I was surprised to discover how much work time employees spend on personal financial issues during times of financial stress, like the situation in which many of our employees find themselves today. How are my investments doing? What can I do to improve their performance? What advisors can I trust? If I or another working adult in my household loses a job, what will we do? How can we cut expenses now “just in case”? These thoughts alone, plus the work-day activity required to resolve such issues, can erode employee productivity significantly. And that erosion can be measured in dollars and cents.
The value of time lost in worry about financial matters
A 1998 study by So-hyun Joo and E. Thomas Garman of Virginia Technical University, Personal Finances and Worker Productivity, identified and attempted to quantify the effects of personal financial wellness on employee productivity. Financial stressors showed a statistically significant correlation with absenteeism and work time use. The time a financially stressed worker loses from productive work is calculated conservatively: “A conservative estimate is that a worker with financial problems spends 15 minutes per day dealing with personal financial matters, or 75 minutes per week, or 62.5 hours in a 50-week work year8. The relationship between personal financial wellness, especially behavioral assessment and overall satisfaction with financial situation, and work time used for personal financial matters has some practical implications. … [E]very 1-point increase in the behavioral assessment index corresponds with 0.0265 decrease in work time used for personal financial matters. Consequently every 1-point increase in behavioral assessment, on a 48-point scale, can reduce 111 minutes of work time used for personal financial matters annually (0.0265 x.75 minute/week x 50 week).”

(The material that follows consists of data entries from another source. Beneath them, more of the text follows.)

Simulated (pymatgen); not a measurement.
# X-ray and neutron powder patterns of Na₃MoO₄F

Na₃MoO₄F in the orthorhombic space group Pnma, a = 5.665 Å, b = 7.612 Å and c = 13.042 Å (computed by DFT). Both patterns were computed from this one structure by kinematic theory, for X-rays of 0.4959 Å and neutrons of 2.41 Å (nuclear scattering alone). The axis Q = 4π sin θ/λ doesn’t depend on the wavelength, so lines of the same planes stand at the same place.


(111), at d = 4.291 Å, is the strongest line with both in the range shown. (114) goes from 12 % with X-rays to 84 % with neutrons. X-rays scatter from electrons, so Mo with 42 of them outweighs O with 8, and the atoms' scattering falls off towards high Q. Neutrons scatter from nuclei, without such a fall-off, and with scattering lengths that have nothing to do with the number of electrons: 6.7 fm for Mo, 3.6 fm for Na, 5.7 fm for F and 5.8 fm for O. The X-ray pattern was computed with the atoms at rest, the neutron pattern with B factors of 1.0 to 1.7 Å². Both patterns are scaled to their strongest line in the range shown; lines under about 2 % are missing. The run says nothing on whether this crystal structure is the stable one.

Is my company losing dollars because of financial illiteracy?
The study provides an illustration of the employer cost of employees’ lack of financial literacy for a company with 1,000 employees, 15% of whose workers have poor financial literacy, and that a modest two-thirds of those workers can benefit from financial education if the annual cost of 62.5 hours of work is $405.94 (approximately $6.50/hr). “[T]he employer may realize a savings of $40,594 ($405.94 x 1,000 x 0.15 x 2/3).” Plug in your own average hourly cost per employee and number of employees to determine a conservative estimate of your corporate savings from providing a Financial Literacy program.